Industrial sublime: Fordlandia’s powerhouse turbine
.
Much of the piping that would provide indoor plumbing to the town was scheduled to be completed the following year. But as Christmas approached, workers bolted to the tower one feature that had nothing to do with water.
1
IT TOOK DEARBORN’S purchasing agents some effort to find a factory whistle that wouldn’t rust from the jungle humidity. Once they did, they shipped it to Fordlandia, where it was perched on top of the water tower, above the tall trees, giving it a seven-mile range. The whistle was piercing enough not only to reach dispersed road gangs and fieldhands but to be heard across the river, where even those not affiliated with Fordlandia began to pace their day to its regularly scheduled blows. The whistle was supplemented by another icon of industrial factory work: pendulum punch time clocks, placed at different locations around the plantation, that recorded exactly when each employee began and ended his workday.
2
In Detroit, immigrant workers by the time they got to Ford’s factories, even if they were peasants and shepherds, had had ample opportunity to adjust to the meter of industrial life. The long lines at Ellis Island, the clocks that hung on the walls of depots and waiting rooms, the fairly precise schedules of ships and trains, and standardized time that chopped the sun’s daily arc into zones combined to guide their motions and change their inner sense of how the days passed.

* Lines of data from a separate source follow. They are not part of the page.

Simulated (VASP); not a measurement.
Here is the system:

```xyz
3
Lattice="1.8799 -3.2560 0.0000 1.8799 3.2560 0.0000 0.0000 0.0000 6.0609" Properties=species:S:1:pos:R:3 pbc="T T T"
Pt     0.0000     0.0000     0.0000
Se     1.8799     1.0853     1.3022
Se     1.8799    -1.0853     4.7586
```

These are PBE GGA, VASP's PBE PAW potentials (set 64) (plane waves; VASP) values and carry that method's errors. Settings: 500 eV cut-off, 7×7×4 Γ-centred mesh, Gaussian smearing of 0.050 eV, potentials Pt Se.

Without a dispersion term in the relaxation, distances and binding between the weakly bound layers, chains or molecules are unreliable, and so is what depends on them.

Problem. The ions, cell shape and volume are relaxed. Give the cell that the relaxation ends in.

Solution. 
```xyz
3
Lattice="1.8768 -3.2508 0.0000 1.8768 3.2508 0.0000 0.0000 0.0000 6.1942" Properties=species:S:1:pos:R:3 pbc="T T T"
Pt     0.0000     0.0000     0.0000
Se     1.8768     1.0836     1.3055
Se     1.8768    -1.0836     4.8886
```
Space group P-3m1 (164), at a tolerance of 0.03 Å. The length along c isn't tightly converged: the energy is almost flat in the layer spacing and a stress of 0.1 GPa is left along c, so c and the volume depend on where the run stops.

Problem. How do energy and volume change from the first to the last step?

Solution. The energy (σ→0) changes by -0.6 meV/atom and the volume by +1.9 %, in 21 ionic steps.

But in the Amazon, the transition between agricultural time and industrial time was much more precipitous. Prior to showing up at Fordlandia, many of the plantation’s workers who had lived in the region had set their pace by two distinct yet complementary timepieces. The first was the sun, its rise and fall marking the beginning and end of the day, its apex signaling the time to take to the shade and sleep. The second was the turn of the seasons: most of the labor needed to survive was performed during the relatively dry months of June to November. Rainless days made rubber tapping possible, while the recession of the floods exposed newly enriched soils, ready to plant, and concentrated fish, making them easier to catch. But nothing was set in stone. Excessive rain or prolonged periods of drought or heat led to adjustments of schedules. Before the coming of Ford, Tapajós workers lived time, they didn’t measure it—most rarely ever heard church bells, much less a factory whistle. It was difficult, therefore, as David Riker, who performed many jobs for Ford, including labor recruiter, said, “to make 365-day machines out of these people.”
3
Fordlandia’s managers and foremen, in contrast, were mostly engineers, precise in their measurement of time and motion. One of the first things the Americans did was set their watches and clocks to Detroit time, where Fordlandia remains to this day (nearby Santarém runs an hour earlier).
*
They scratched their heads when confronted with workers they routinely described as “lazy.” Archie Weeks’s daughter remembers her father throwing his straw hat on the ground more than once in frustration. With a decided sense of purpose that grated against the established rhythms of Tapajós life (David Riker liked to say that
hurry
was an “obscene” word in the valley), proudly affiliated with a company renowned for its vanguard interlocking efficiency, Ford’s men tended to treat Brazilians as instruments. And called them such. Matt Mulrooney gave his workers nicknames. “This fellow I had named Telephone. When I wanted to send a message or an order down front, I’d just holler, ‘Telephone!’ and he’d show up.”